BERLIN -- France and Germany recently issued a joint postage stamp as part of a yearlong celebration of the 50th anniversary of the Élysée Treaty, the landmark agreement between the two former enemies.
The stamp is identical, except for one telling difference. In each country, it bears a picture of a man and woman, side by side, peering through lenses colored in blue-white-red and black-red-gold. But the French stamp costs 80 euro cents, while its German twin sells for only 75.
In a year loaded with symbolic gestures and 4,000 events, including Tuesday's joint session of Parliament, joint cabinet dinner and a concert, that 5-cent disparity is a reminder that despite the decades of friendship and enormous day-to-day cooperation, significant, often devilish, differences persist.
De Gaulle once described Europe as "a coach with horses, with Germany the horse and France the coachman." Since he signed the treaty with Konrad Adenauer in 1963, successive governments in both countries have struggled to overcome, or overlook, what divides them.
But the relationship has never been as close as some hoped. While the German news media celebrated Tuesday's anniversary of a treaty that has been a cornerstone for the European Union and German prosperity, the tone from France was harsher. Le Figaro called it "a friendship broken down," foundering on "diplomatic and economic tensions," while Le Monde called the event "a festival of hypocrisy."
The critical matter, however, is that war between the two peoples, who murdered each other for centuries, seems as inconceivable now as the Spanish Inquisition.
"Coming from a long history of conflict and war, they have succeeded in intertwining themselves so closely that today one can no longer imagine it any other way than both partners working closely together," said Georg Link, the German foreign minister's commissioner for Franco-German cooperation.
Chancellor Angela Merkel, a conservative, and President François Hollande, a Socialist, began the festivities on Monday here, with a question-and-answer session with university students from both countries. Sitting side by side, they appeared at ease for the first time since Mr. Hollande came to power last May, exchanging jokes and using first names -- a public first, and a telling shift.

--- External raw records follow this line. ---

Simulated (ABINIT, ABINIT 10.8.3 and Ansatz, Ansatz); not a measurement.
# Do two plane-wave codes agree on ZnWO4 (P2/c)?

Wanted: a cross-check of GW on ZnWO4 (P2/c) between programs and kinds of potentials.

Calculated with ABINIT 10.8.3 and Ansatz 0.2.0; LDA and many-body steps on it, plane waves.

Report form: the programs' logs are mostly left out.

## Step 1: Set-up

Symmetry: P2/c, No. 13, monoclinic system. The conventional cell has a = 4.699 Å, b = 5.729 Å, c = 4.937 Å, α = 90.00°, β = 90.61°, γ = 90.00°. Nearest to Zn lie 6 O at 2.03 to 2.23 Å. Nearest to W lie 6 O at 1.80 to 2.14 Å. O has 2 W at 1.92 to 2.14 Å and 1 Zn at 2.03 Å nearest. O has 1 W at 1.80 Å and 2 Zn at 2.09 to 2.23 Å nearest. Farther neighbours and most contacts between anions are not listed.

Yet, even if the two succeed in establishing a better relationship, the tensions between centralized, statist France and federal Germany are real and will persist. They involve European issues like the euro zone crisis and the failed merger of the aerospace giants EADS and BAE Systems, as well as foreign policy matters, like the obvious disagreements over military engagements in Libya and now Mali.
French officials say the two leaders get on decently, agree on fundamental questions and maintain a daily web of contacts and relationships at all levels. They argue that former President Nicolas Sarkozy of France, a conservative, deferred too much to Ms. Merkel to the detriment of the euro and economic growth, and that Mr. Hollande and Ms. Merkel have gotten more done through compromise.
Honest about their differences, Mr. Hollande cited as examples of the new relationship a "pact for growth" to go alongside a fiscal discipline treaty, championed by Ms. Merkel, and the ability to come to agreement on the single banking supervisory system for the euro zone. Ms. Merkel said they planned to meet in May to work out a joint position on economic cooperation, growth and competitiveness ahead of the next European Union summit in June.
The French have sought to "rebalance" the power structures within the European Union by working closely with the Spanish and Italian leaders, and softened the quasi-religious quality of the German prescription of budget discipline and debt reduction.
But it remains true in European Union affairs that Ms. Merkel's words carry more weight than those of any other leader -- and not just because of Germany's demographic and economic power. There is an understanding that nothing works in the bloc without German agreement, and that France, weaker economically and more saddled with debt, plays a more junior role.
A survey of 25,000 people on either side of the border released ahead of Tuesday's festivities showed that while 80 percent of Germans and 70 percent of French hold the other in high regard, stereotypes persist.
The French still see themselves as Europe's center of policy creativity, but view Germany as the overly cautious, and increasingly begrudging, paymaster. The Germans, however, consider their caution one of their greatest assets, and grumble at French reluctance to reform their social-welfare system and reduce their dependence on nuclear energy.
With an active military and a seat on the Security Council, the French also see themselves as playing a far more important diplomatic role globally, while Germany seems to have regressed in its willingness to use force.
As France has moved to engage militarily in Mali, for instance, responding quickly to a cry for help from an ally, French officials note that while Britain was quick to offer air transport help, Berlin initially pledged only political support. The Germans have since offered two cargo planes.
On Tuesday the chancellor gave no indication of German eagerness to join the fight, thanking French troops for their efforts "for all of us."
One enduring bond between Paris and Berlin is a belief in the importance of the European Union as an anchor for peace and prosperity. The leaders have acknowledged that the strength of their bond has often proved troubling for their European partners, as seen in British efforts to renegotiate its terms for membership.
"Europeans have a special view of German-French relations," Mr. Hollande told a group of students, with a smile. "When we get along, they are afraid it will be to their detriment. And when we do not get along, they realize then that it is to their detriment."